All three deliver the same 12 months of security updates. The license is tied to the MSA used at enrollment; swapping accounts later breaks coverage.
Prerequisites: what your PC needs before enrollment
The enrollment prompt won’t appear unless your device meets strict technical conditions.
- Must be on Windows 10 version 22H2. Home, Pro, Pro Education, or Pro for Workstations editions. Enterprise and domain-joined machines are excluded from the consumer program and must use volume licensing.
- Must have recent cumulative updates installed. The August 2025 update (commonly referred to as KB5063709) fixed early enrollment bugs and helps surface the prompt. The September 2025 mandatory security update is now rolling out and includes further refinements. Install every pending update and reboot until Windows Update reports “You’re up to date.”
- Must sign in with a Microsoft Account that is an administrator on the machine. Local accounts won’t trigger the enrollment option.
Community forums and tech press have documented that users who installed the August or September cumulative updates often saw the enrollment link immediately. Others, still waiting, illustrate the phased rollout.
The phased rollout tightens the clock
Microsoft is rolling out the enrollment experience in waves. Even fully patched, eligible devices may not see the “Enroll now” link right away. The company says everyone will have it before October 14, but that leaves little margin for procrastination.
A day or two of checking without the link may be normal. Waiting until mid-October, however, is a gamble. If the prompt hasn’t appeared by the deadline, the device misses out. The safe move: install updates now, check Windows Update daily, and enroll the moment the link appears.
Why unpatched Windows 10 is a magnet for attackers
Without monthly security updates, newly discovered vulnerabilities remain unpatched indefinitely. Attackers closely track Patch Tuesday releases and reverse-engineer fixes to develop exploits for unpatched systems. A Windows 10 machine without ESU becomes a soft target the moment the last regular update ships.
ESU plugs that gap for one year, but only for flaws rated Critical or Important by Microsoft’s Security Response Center. Lower-severity bugs and non-security quality issues are left unaddressed.

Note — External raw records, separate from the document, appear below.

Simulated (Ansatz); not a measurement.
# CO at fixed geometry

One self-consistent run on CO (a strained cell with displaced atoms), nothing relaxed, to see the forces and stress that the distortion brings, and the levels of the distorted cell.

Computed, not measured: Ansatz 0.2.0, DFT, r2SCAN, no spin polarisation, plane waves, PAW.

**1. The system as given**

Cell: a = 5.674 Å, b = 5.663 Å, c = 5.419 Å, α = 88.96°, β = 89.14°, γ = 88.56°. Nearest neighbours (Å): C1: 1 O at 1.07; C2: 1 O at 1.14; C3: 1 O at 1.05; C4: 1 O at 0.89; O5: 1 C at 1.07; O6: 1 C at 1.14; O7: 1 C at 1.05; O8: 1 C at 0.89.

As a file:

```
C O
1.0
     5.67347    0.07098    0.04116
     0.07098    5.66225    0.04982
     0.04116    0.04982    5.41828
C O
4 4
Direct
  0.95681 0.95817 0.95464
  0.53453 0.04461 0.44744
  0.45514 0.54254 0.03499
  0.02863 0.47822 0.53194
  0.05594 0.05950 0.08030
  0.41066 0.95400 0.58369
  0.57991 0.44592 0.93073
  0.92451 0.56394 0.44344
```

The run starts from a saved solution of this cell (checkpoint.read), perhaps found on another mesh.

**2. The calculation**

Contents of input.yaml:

The scale of the challenge
Market share estimates paint a sobering picture. StatCounter data showed Windows 10 still holding roughly 44% of desktop Windows usage by mid-2025—equivalent to something north of 600 million devices. Those numbers are directional; no official Microsoft census exists. But even a conservative reading makes clear that a vast user base must either migrate or enroll in ESU.
Forbes reported that Windows 11 finally began regaining share after a brief Windows 10 rebound, but the clock is ticking for the holdouts. Many are on hardware that cannot meet Windows 11’s TPM 2.0, Secure Boot, and CPU requirements, making ESU their only official path to continued patching.
Privacy, identity, and consumer friction
The Microsoft Account mandate has drawn sharp criticism. Even the $30 paid ESU license requires a device to be associated with an MSA. Privacy-conscious users who have long avoided cloud accounts are forced to choose between losing security coverage and joining Microsoft’s account ecosystem.
Tech outlets and forum commenters have flagged this as a significant policy lever. Microsoft’s own documentation frames the MSA as a convenience—it binds the license to the user and enables coverage across up to ten devices—but for many, it’s a dealbreaker. The alternatives: upgrade to Windows 11 (which also pushes MSA sign-in but still allows workarounds for local accounts) or switch to a non-Microsoft OS.
Step-by-step: how to enroll in ESU today
A practical checklist for any Windows 10 user:
- Back up your PC now. Create a full system image and file backup. Store it offline. A rare but real possibility exists that cumulative updates or enrollment steps could expose driver or firmware incompatibilities.
- Verify your Windows version. Settings > System > About—you must be on Windows 10 version 22H2. If not, update via Windows Update.
- Install all pending updates. Reboot repeatedly until no updates remain. Look for the September 2025 cumulative update (or any later LCU) and ensure the servicing stack is current.
- Sign in with a Microsoft Account that has administrator privileges. If you currently use a local account, switch sign-in type first.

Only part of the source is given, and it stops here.